Reporting a vulnerability or issue#

If you have identified that Cahute or any of its utilities does not work properly, or would like to suggest a feature or evolution, there are different procedures depending on the issue.

Warning

Once your issue is up or sent, please check on it every few days at least, or leave a way for the maintainers to contact you without giving up their privacy (i.e. no phone numbers, social network profile or instant messaging address); an e-mail address is fine.

An issue reported by someone who can’t answer once additional details are required from them is an issue that gets closed and has wasted everyone’s time and efforts.

Warning

For any type of issue, due to the fact that Cahute is free software maintained by people on their free time, there is no guarantee of any delay, or even of a response or that the issue won’t be closed due to lack of availability on the maintainers’ part.

Note however that this warning is worst case scenario, and hopefully, it won’t come to that for any correctly reported issue.

Reporting a vulnerability#

If your issue has security implications, e.g. if it allows a malicious device to access the host and/or execute arbitrary code without authorisation, please send an e-mail to Thomas Touhey, the maintainer of Cahute, at <security@cahuteproject.org>.

Note

Please only use this e-mail address if there is security implications to your demand. If you are not sure if your issue qualifies or not, send it anyway; use your best judgment.

Reporting any other issue or evolution request#

For all other issues, you can create an issue on the issue tracker at Gitlab.

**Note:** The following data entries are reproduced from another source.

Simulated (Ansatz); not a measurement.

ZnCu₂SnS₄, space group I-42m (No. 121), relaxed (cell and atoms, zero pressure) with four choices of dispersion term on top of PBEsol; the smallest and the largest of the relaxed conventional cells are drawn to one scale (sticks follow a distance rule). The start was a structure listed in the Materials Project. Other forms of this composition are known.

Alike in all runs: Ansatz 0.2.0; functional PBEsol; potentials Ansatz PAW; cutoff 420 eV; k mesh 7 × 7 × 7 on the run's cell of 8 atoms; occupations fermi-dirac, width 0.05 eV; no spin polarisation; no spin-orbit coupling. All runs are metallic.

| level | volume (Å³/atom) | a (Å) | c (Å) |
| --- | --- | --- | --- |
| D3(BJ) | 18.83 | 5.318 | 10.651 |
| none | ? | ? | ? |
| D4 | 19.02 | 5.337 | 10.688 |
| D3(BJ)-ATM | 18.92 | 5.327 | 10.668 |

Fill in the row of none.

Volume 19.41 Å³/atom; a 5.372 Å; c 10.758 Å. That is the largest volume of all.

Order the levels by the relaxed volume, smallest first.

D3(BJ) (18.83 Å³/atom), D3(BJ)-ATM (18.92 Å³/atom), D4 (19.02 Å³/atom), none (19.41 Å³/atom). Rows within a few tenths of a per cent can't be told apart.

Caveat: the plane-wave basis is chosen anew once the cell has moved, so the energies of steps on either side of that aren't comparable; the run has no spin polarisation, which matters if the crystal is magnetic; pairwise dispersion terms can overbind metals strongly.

If you are effectively reporting a bug in your issue, please include the following elements:

  • System and version (e.g. Debian 14, Ubuntu 22.04 LTS, Windows 11 Pro, …).

  • Architecture (x64, ARM, …).

  • Cahute version (e.g. 0.1, 1.2.1, …).

  • If the issue regards a communication protocol: the calculator model and OS version, e.g. Graph 90+E with OS 03.60.2202.

  • Steps to reproduce the issue, on both the host and any device that was implicated in the operation. (The order is important!)